Having just upgraded to 4.1, I'm having some major problems. I have a rather large SCSI-based VM, XP SP2, originally converted from Parallels way back in 1.0. After upgrade from 4.0, which went smoothly enough, I tried to run an application, and the system slowed to a crawl, with CPU usage of 200%. I had to do a hard reset of the VM, as it wouldn't shut down. After starting up again, another hard reset was required. Now, after the third time, everything is running, but very slowly, and resting CPU usage with Outlook, Firefox and Quickbooks loaded is around 35%. It's very sluggish.
How can I begin tracking down, and ideally correcting this problem? Thanks in advance to the tireless team and their equally tireless supporters.
Since this was imported from Parallels, I am going to recommend trying one thing to see if this helps at all though I don't think it will. Let's create a new VMware Fusion VM settings file that points to your existing virtual disk that you have been using.
1) Launch VMware Fusion and click New, click Next to proceed
2) Select Windows XP Professional and click Next
3) Assign it a new name and click Next
4) In the Virtual Hard Disk screen, click on the Advanced Disk Options arrow, check the "Use an existing virtual disk" checkbox and click on the popup menu to select your existing VMDK from your existing virtual machine. Click Next
5) On the last screen, I believe it will have a Start VM option. Uncheck this and click Finish
6) In the Virtual Machine Library, select the new VM and click on Settings. Make sure the memory setting is appropriate for your VM and click OK.
7) Select the "New" VM in the VM Library and click on Run
NOTE: I am running an internal build and steps to finish may be slightly different.
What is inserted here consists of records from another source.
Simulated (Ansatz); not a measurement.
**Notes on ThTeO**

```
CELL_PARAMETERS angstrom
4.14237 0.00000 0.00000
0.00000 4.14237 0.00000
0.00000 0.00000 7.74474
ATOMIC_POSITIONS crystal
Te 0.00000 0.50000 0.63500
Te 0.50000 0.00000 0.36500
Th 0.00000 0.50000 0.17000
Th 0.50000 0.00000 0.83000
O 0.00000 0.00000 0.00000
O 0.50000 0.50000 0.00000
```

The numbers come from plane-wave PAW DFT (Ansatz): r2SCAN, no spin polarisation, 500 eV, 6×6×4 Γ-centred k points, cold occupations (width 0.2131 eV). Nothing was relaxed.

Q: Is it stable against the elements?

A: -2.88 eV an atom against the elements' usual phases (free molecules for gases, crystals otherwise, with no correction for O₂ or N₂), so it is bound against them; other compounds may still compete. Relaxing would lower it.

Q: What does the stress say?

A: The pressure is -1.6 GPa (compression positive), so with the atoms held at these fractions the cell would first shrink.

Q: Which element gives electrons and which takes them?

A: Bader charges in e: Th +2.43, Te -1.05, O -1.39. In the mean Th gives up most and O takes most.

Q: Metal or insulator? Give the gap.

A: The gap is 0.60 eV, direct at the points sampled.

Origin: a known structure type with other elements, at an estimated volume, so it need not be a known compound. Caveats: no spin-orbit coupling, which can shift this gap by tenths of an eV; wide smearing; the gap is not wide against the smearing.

This should give you the default settings for a new VM but use your existing virtual hard disk. Make sure to update the VMware Tools to the latest version as well by select "Install VMware Tools" from the Virtual Machine menu once Windows has booted. You will then have to restart after the update to tools.
Once you have done these two things, if things still are funky I would be looking at to what could be wrong with Windows installed inside your VM.
Let us know if this helps.
Pat
>three topics:
*
[url=http://www.vmware.com/community/thread.jspa?threa
dID=90181]CPU usage vmware-vmx at25 % when
idle[/url]
*
[url=http://www.vmware.com/community/thread.jspa?threa
dID=89766] Processor Utilization[/url]
*
[url=http://www.vmware.com/community/thread.jspa?threa
dID=90476] airport process using excess CPU?[/url]
Thank you. I had looked at these, detached all USB devices, and upgraded to 4.1 to correspond to OSX 10.4.10. And I'm running a Quad MacPro with 6 gigs RAM, rather than a McBook.
Thank you. I had looked at these, detached all USB
devices, and upgraded to 4.1 to correspond to OSX
10.4.10. And I'm running a Quad MacPro with 6 gigs
RAM, rather than a McBook.
Did that help or do you still experience the same issue?
Ciao, Andreas
The problems I am experiencing are after having taken the recommended corrective measures. I certainly notice an increase in CPU load when connecting USB devices, so they remain detached.
What's the CPU usage in the virtual machine? What process is taking up CPU time when this happens?
What's the CPU usage in the virtual machine? What
process is taking up CPU time when this happens?
Sending "control-alt-del" from the Virtual Machine menu isn't launchingi task manager; I have to launch it from the command line (taskmgr.exe).
When I do so, I find that the VM CPU using is varying between 4% and 19%. "System Idle Process" consumes 82-95% of CPU usage, though occupying only 28K of memory.
Meanwhile, on the Mac side, with only Task Manager running, CPU usage varies between 28-40%. (I initially thought it was higher, but Outlook left its executable running when I quit the interface).
When I do so, I find that the VM CPU using is varying
between 4% and 19%. "System Idle Process" consumes
82-95% of CPU usage, though occupying only 28K of
memory.
The System Idle Process is Window's way of accounting for idle time, it's normal for an idle system so show this as accounting for 98-99% CPU.
Meanwhile, on the Mac side, with only Task Manager
running, CPU usage varies between 28-40%. (I
initially thought it was higher, but Outlook left its
executable running when I quit the interface).
Is this for all processes, or only vmware-vmx? If just vmware-vmx, it does sound high, but your guest also doesn't quite sound idle.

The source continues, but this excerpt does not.